Version: 2.6.1

Classpath Handling

Storm is an Application Container

Storm provides an application container environment, a la Apache Tomcat, which creates a potential for classpath conflicts between Storm and your application. The most common way of using Storm involves submitting an "uber JAR" containing your application code with all of its dependencies bundled in, and then Storm distributes this JAR to Worker nodes. Then Storm runs your application within a Storm process called a Worker -- thus the JVM's classpath contains the dependencies of your JAR as well as whatever dependencies the Worker itself has. So careful handling of classpaths and dependencies is critical for the correct functioning of Storm.

Adding Extra Dependencies to Classpath

You no longer need to bundle your dependencies into your topology and create an uber JAR, there are now facilities for separately handling your topology's dependencies. Furthermore, there are facilities for adding external dependencies into the Storm daemons.
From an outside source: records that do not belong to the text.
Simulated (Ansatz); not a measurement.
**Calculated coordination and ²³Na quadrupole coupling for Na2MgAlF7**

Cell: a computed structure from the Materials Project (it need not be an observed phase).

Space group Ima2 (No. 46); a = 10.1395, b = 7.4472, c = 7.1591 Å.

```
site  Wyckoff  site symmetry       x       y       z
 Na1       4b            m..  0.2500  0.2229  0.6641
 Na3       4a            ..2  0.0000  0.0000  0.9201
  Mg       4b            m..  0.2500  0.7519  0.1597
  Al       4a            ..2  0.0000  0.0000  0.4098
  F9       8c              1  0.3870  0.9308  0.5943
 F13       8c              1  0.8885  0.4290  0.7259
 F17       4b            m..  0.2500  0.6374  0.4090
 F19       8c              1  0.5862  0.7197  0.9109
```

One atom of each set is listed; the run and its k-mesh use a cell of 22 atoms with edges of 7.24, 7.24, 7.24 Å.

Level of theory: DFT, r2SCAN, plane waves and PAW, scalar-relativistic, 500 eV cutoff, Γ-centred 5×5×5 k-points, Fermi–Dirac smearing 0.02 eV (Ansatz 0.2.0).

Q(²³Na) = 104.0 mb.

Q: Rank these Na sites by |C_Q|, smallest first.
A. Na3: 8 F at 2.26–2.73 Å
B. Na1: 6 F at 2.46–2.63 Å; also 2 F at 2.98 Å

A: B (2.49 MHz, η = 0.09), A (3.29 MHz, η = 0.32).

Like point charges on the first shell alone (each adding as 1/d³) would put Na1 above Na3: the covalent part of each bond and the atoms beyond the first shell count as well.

The storm.py launcher script allows you to include dependencies into the launched program's classpath via a few different mechanisms:

  1. The --jar and --artifacts options for the storm jar command: allow the inclusion of non-bundled dependencies with your topology; i.e., allowing specification of JARs that were not bundled into the topology uber-jar. This is required when using the storm sql command, which constructs a topology automatically without needing you to write code and build a topology JAR.
  2. The ${STORM_DIR}/extlib/ and ${STORM_DIR}/extlib-daemon/ directories can have dependencies added to them for the inclusion of plugins & 3rd-party libraries into the Storm daemons (e.g., Nimbus, UI, Supervisor, etc. -- use extlib-daemon/) and other commands launched via the storm.py script, e.g., storm sql and storm jar (use extlib). Notably, this means that the Storm Worker process does not include the extlib-daemon/ directory into its classpath.
  3. The STORM_EXT_CLASSPATH and STORM_EXT_CLASSPATH_DAEMON environment variables provide a similar functionality as those directories, but allows the user to place their external dependencies in alternative locations.
    • There is a wrinkle here: because the Supervisor daemon launches the Worker process, if you want STORM_EXT_CLASSPATH to impact your Workers, you will need to specify the STORM_EXT_CLASSPATH for the Supervisor daemon. That will allow the Supervisor to consult this environment variable as it constructs the classpath of the Worker processes.

Which Facility to Choose?

You might have noticed the overlap between the first mechanism and the others. If you consider the --jar / --artifacts option versus the extlib/ / STORM_EXT_CLASSPATH it is not obvious which one you should choose for using dependencies with your Worker processes. i.e., both mechanisms allow including JARs to be used for running your Worker processes. Here is my understanding of the difference: --jar / --artifacts will result in the dependencies being used for running the storm jar/sql command, and the dependencies will be uploaded and available in the classpath of the topology's Worker processes. Whereas the use of extlib/ / STORM_EXT_CLASSPATH requires you to have distributed your JAR dependencies out to all Worker nodes. Another difference is that extlib/ / STORM_EXT_CLASSPATH would impact all topologies, whereas --jar / --artifacts is a topology-specific option.

Abbreviation of Classpaths and Process Commands

When the storm.py script launches a java command, it first constructs the classpath from the optional settings mentioned above, as well as including some default locations such as the ${STORM_DIR}/, ${STORM_DIR}/lib/, ${STORM_DIR}/extlib/ and ${STORM_DIR}/extlib-daemon/ directories. In past releases, Storm would enumerate all JARs in those directories and then explicitly add all of those JARs into the -cp / --classpath argument to the launched java commands. As such, the classpath would get so long that the java commands could breach the Linux Kernel process table limit of 4096 bytes for recording commands. That led to truncated commands in ps output, making it hard to operate Storm clusters because you could not easily differentiate the processes nor easily see from ps which port a worker is listening to.

After Storm dropped support for Java 5, this classpath expansion was no longer necessary, because Java 6 supports classpath wildcards. Classpath wildcards allow you to specify a directory ending with a * element, such as foo/bar/*, and the JVM will automatically expand the classpath to include all .jar files in the wildcard directory. As of STORM-2191 Storm just uses classpath wildcards instead of explicitly listing all JARs, thereby shortening all of the commands and making operating Storm clusters a bit easier.